Const char* pointers

Question

I have a miss-understanding with pointers.

const char* p = "Some text";
const char* q = "Some text";
if (p == q)
    cout << "\nSAME ADDRESS!";
cout << "\np = " << p; 
cout << "\nq = " << q; //same outputs "Some text"

In Visual Studio 2015 the syntax if (p == q) doesn't compare addresses, it compares the values... I thought it was supposed to be something like if (*p == *q).

So how do I compare addresses? I thought using if (&p == &q), but it's been said that it would be addresses of pointers, not the address of what they point to.

Answer 1

In Visual studio 2015 the syntax if (p == q) doesn't comparing addresses, it compares the values...
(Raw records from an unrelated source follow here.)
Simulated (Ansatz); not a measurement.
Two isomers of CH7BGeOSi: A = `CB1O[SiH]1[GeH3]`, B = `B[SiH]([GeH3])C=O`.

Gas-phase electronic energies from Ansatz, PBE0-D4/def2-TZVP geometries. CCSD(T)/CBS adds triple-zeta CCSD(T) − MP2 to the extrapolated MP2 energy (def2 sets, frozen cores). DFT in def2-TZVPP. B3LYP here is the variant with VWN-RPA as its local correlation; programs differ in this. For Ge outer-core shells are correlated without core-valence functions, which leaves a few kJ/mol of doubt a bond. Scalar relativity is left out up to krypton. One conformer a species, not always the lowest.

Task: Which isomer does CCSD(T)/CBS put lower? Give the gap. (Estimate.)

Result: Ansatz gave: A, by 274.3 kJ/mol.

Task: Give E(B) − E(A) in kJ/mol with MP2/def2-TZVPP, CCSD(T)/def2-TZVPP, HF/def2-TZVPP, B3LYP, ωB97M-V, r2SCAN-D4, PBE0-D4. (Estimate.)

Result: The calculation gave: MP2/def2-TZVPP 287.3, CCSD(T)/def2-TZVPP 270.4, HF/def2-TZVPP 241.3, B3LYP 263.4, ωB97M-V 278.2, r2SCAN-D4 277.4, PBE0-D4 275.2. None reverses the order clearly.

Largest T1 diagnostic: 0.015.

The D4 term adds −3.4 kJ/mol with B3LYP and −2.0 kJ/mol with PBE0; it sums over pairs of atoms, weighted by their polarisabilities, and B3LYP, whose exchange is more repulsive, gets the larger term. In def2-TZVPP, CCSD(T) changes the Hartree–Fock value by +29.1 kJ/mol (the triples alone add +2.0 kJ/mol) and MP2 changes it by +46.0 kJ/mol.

It does compare addresses. String (or other) literals with the exact same content will be optimized to be instantiated only once (at the same address).

To check the actual address use a statement like

cout << (void*)p << ' ' << (void*)q << endl;

Answer 2

I think you're mixing up two different concepts. If you have two pointers p and q of any type, then p == q always compares the addresses stored in the pointers rather than the objects being pointed at. As a result, the statement

if (p == q) 

tests whether p and q are literally pointing at the same object. As to why you're getting back the same objects - many compilers, as an optimization, will pool together all string literals of the same value into a single string literal and set all pointers to share it. This optimization saves space in the binary. It's also why it's undefined behavior to write to a string literal - if you could write to a string literal, then you might accidentally pollute other strings initialized to that literal.

Independently, the streams library is specifically programmed so that if you try to print out a const char *, it will treat that const char* as a pointer to the start of a null-terminated string, and then print out all of the characters in that string.

If you wanted to instead print out the addresses, you can cast the pointers to void* first:

cout << static_cast<const void*>(p) << endl;
cout << static_cast<const void*>(q) << endl;

The reason this works is that the streams library is designed so that if you try to print out a pointer that isn't a character pointer, it displays the address. The typecast basically tells the compiler "please forget that this is actually a char* and instead treat it like a generic pointer."

Similarly, if you want to compare the strings themselves, use strcmp:

if (strcmp(p, q) == 0) {
   // Equal!
}

That said, in C++, you should probably consider using std::string instead of const char*, since it's safer and easier to use.

Answer 3

Usually it depends on compiler options (implementation-defined) whether the compiler will store identical string literals as one string literal or separatly.

So for this code snippet

const char* p = "Some text";
const char* q = "Some text";
if (p == q)

the condition in the if statement can either evaluate to true or to false.

From the C++ Standard (2.14.5 String literals)

12 Whether all string literals are distinct (that is, are stored in nonoverlapping objects) is implementationdefined. The effect of attempting to modify a string literal is undefined.

Thus in this statement

if (p == q)

there are indeed compared pointers but the result of the comparison is implementation-defined and in general can be controlled by the programmer by means of setting compiler options.